Tuesday, July 22, 2014

Setting the Stage: A Journey to Making Macbeth


This week we open our 4th Annual Shakespeare in Ford Heritage Park performance, and year four seemed like a good time to do something completely different.  After three successful Shakespeare performances and two successful main stage plays, it felt like time to up the ante, so to speak, and bring audiences something they haven't seen from us before.  That meant picking the right show, the right actors, and making the right changes.  We're never fans of making change for the sake of changing, and each decision that brought us to the culmination of Macbeth had to be the right one.

There is a lot of Shakespeare out there, and any acting troupe runs the risk of competing with the same show being done by someone else each year.  We also have the added challenge of working outdoors, which is both exciting and sometimes difficult.  It is, for example, difficult to do a balcony scene in Romeo and Juliet without the ability to create a balcony.  That thought propelled us forward, forced to wonder if set dictates too many acting choices, and if it was even necessary in some cases.  Could a show stand alone with minimal props and set?  Now, there was an exciting challenge.  So we decided, whatever we did, we were doing it without a set.  But what show didn't depend on the set to propel the story?  What show did we want to do with the freedom of open space to use as we wished?  What would we do with so much space?  One word.  Combat.  Yet another way we could shake things up.  For all of our performances, we have never been able to do combat, and this seemed like a perfect opportunity to find a show where we could showcase some combat skills that we haven't necessarily been known for in the past.  All of these choices, and probably a hundred more, led us to settle on Macbeth. 

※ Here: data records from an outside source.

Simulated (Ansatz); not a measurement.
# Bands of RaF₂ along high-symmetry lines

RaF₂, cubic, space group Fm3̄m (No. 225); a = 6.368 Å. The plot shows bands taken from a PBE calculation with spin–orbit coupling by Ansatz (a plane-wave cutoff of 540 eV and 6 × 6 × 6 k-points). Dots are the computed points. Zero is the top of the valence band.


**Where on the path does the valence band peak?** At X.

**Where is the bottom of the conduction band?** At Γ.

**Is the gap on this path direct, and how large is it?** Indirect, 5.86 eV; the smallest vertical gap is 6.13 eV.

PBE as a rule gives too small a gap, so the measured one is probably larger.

As with any show selection, the choices that lead to the show also lead to a million other choices.  Costumes, props, set pieces, actors.  Every moving part has to come together to work as one, and we are a small theater company.  We have a small pool of actors, a small collection of props, and most importantly, a small budget.  We needed to make more choices, and they had to be good ones.  One of our first choices, given our small pool of actors who auditioned, was to bend the gender roles for several characters.  Bending those genders meant picking the right Macbeth, who would compliment those gender changes rather than highlight them as strange.  We chose to bend strong leadership roles and give them to women, who we knew would portray them as nobly and as filled with strength as any male counterpart.  We created women warriors.  We gave female characters a strength they do not often get to find in Shakespeare plays.  We chose a Macbeth who was strong, physically intimidating, but easily swayed by the guiding hand of his wife.  We chose a Lady Macbeth who was not simply evil, but cunning.  We took our actors and pushed them out of their comfort zones and asked them to play roles that were challenging, but we hoped were also rewarding.

Part of those casting choices also came down to who we wanted to see in combat, and who we wanted to cheer for to be the victor, or to see defeated, in each fight.  Much of this was on the shoulders of the actors to create the character, but a fight is a character in itself.  It is nuanced.  It requires skill.  It takes as much from an actor emotionally as a fit of crying on stage.  A fight done well is a fight remembered.  That meant partnering with the right fight choreographer, and we were fortunate enough to be put in touch with Maestro Christopher Barbeau of Ringstar Studio who expertly guided our inexperienced actors into honed fight performers.  The entire process was exciting to witness, and it's hard to say whether we've seen our actors have so much fun learning a new skill.  

Costuming began anew with this show, creating full dresses for Lady Macbeth, entire kilt ensembles for each actor, building each character and each scene through color and texture, which we hadn't had an opportunity to do before now.  We really got to step it up with some of our choices, and our production manager remarked this week that this may be the most individual costume pieces any one actor has been assigned in the history of the company.  Plus, who doesn't love a good kilt?

In the end, we've gone down quite a path that has led us to this, our end product.  It has been challenging, exhausting, exciting and rewarding all at once.  We hope that when we open on Thursday, audiences see something they weren't expecting, particularly from our tiny theater troupe performing in a park in Ypsilanti.  We hope that we've been successful in our attempt to make this show something more than audiences have seen from us in the past, and that our efforts to impress have led to an enjoyable experience for both actors and audience members alike.  Most importantly, we hope you come out to see the show, and tell us what you think!  We do this for you, our community.  We hope you enjoy it.